Ewen Macdonald had problems with his brother-in-law Scott Guy but he would not inflict an unsolved murder on his wife and children, his lawyer says.

The defence in Macdonald's murder trial began its closing address today, after a four-hour Crown closing address and more than three weeks of evidence in the High Court at Wellington.

Macdonald, 32, has denied murdering Mr Guy, 31, after growing tensions over the family farm they co-managed.

Mr Guy was shot dead in the driveway of his Feilding property as he left to do the milking in the pre-dawn darkness of July 8, 2010.


Macdonald's wife Anna, Mr Guy's sister, sat in the court's public gallery today beside her father and mother, Bryan and Jo Guy, and older sister Nikki.

On the opposite side of the public gallery, Macdonald's father Kerry sat behind the dock.

In his closing address, defence lawyer Greg King said the case was not about allegations, but about evidence.

The Crown alleges Mr Guy was shot dead about 4.43am, but Mr King said four nearby residents had given "cold, hard evidence" they heard bangs or were woken about 5am.

The only contrary evidence was the "convoluted" testimony of Derek Sharp, who said high-tension power lines nearby had made his alarm clock 15 minutes fast - which a defence expert witness later said was impossible.

Macdonald was seen on the family farm about 5am so he could not have killed Mr Guy then, Mr King said.

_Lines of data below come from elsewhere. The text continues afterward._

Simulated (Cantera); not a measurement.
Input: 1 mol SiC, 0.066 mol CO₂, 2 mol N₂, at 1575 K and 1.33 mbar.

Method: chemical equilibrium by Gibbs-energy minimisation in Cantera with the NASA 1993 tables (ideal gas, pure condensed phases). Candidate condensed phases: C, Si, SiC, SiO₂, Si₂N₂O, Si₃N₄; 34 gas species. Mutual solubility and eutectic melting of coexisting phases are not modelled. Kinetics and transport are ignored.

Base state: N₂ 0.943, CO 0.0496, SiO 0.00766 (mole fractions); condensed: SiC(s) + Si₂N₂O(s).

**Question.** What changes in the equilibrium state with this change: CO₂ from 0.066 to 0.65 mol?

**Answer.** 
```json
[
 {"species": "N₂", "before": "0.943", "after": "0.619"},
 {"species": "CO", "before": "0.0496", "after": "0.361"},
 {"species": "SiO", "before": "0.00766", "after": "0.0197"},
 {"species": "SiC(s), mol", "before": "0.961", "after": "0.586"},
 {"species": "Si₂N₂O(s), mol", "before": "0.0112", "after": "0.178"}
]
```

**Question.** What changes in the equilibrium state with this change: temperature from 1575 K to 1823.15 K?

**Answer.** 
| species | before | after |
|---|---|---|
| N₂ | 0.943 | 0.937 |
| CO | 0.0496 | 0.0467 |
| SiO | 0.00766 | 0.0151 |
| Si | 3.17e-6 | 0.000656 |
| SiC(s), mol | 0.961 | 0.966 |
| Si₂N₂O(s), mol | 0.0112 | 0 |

The only witness who was awake at the time of the shots, Bonnie Fredriksson, heard three bangs in quick succession, while flatmate Mr Sharp was woken by the first bang and heard two more.

Mr King said if there were three shots, the murder weapon could not be the farm's double-barrel shotgun, which Macdonald allegedly used.

An expert firearms witness yesterday said it would take seven seconds to reload the gun after firing two shots.

Mr King said the Crown had ignored car tyre marks at the scene and the sighting of a mystery sedan on Aorangi Rd.

Doubts were also raised by other aspects of the police inquiry, including the theft of shotguns in the area, a string of local burglaries, and a man who smelled of alcohol and cigarettes who came looking for Mr Guy at his old home days before his death.

Mr King said all of those aspects raised enough doubt without even getting into the dynamics within the Guy family.

There was no doubt Macdonald and Mr Guy had problems in the past, but it was Mr Guy who had caused the animosity when the Macdonalds moved into the family home on the farm.

Mr King said his client had admitted the "dreadful, shameless, shameful" acts of vandalism and arson against Mr Guy's property.

But the acts were directed at property, not people, which made "a world of difference".

Mr King questioned why Macdonald would murder Mr Guy, knowing that his accomplice in his earlier crimes, Callum Boe, could link him to them.

He also asked why he would commit "blatant murder" instead of making it look like a farming accident.

"Why not push him under a tractor, under a wheel."

And Mr King questioned why Macdonald would "inflict an unsolved murder" on his wife, his four children, his two nephews and his in-laws.

"You wouldn't do it to your wife and kids."

In his closing address, Crown prosecutor Ben Vanderkolk told the jury Mr Guy's murder was planned and "intensely personal".

Macdonald had repeatedly voiced concerns about unfairness or inequality on the farm, and felt threatened when Mr Guy announced he wanted to inherit the family farm.

The issues on the farm had been sorted out, but were still alive in Macdonald's mind and never went away, he said.

When new and wild ideas for the farm were discussed days before Mr Guy's death, Macdonald "gets it into his head" to commit murder.

Mr Guy's murder came after what the Crown alleges was a series of "failed, intensifying efforts" to intimidate Scott and Kylee Guy off the farm.

Macdonald put "poisonous letters" in their mailbox, burned down an old farm house on their property and vandalised a new house being built there.

The attacks were personal and stemmed from a "deeply embedded bitterness".

Mr Vanderkolk said there were no witnesses to the murder, but the Crown did not have to prove every circumstance or coincidence in the case beyond reasonable doubt.

Strands of facts in combination could prove guilt, and the jury should not be "scared or frightened" of finding Macdonald guilty.

Mr Vanderkolk said there were coincidences in the case that could not be explained away.

Macdonald knew the timing of the farm's morning routine and knew when to close the gates to Mr Guy's driveway to trap him.

Mr Guy got out of his ute, opened the gates and was gunned down by his killer. All Macdonald had to do to get away with the murder was return to the farm undetected and make it appear he had just got up to do the milking, Mr Vanderkolk said.

Once he was back to the farm everything he did was "safe, normal or explicable" as part of the normal farm routine.

But Mr Vanderkolk said there were telling signs.

Macdonald had used the words "his face" - even though he had not been close enough to see Mr Guy's face from the police cordon - and twice said Mr Guy had been shot before police knew how he had died.

"He knew because he was the gunman. He knew because he had taken those two shots."

Mr King will finish his closing address before Justice Simon France and a jury of 11 tomorrow.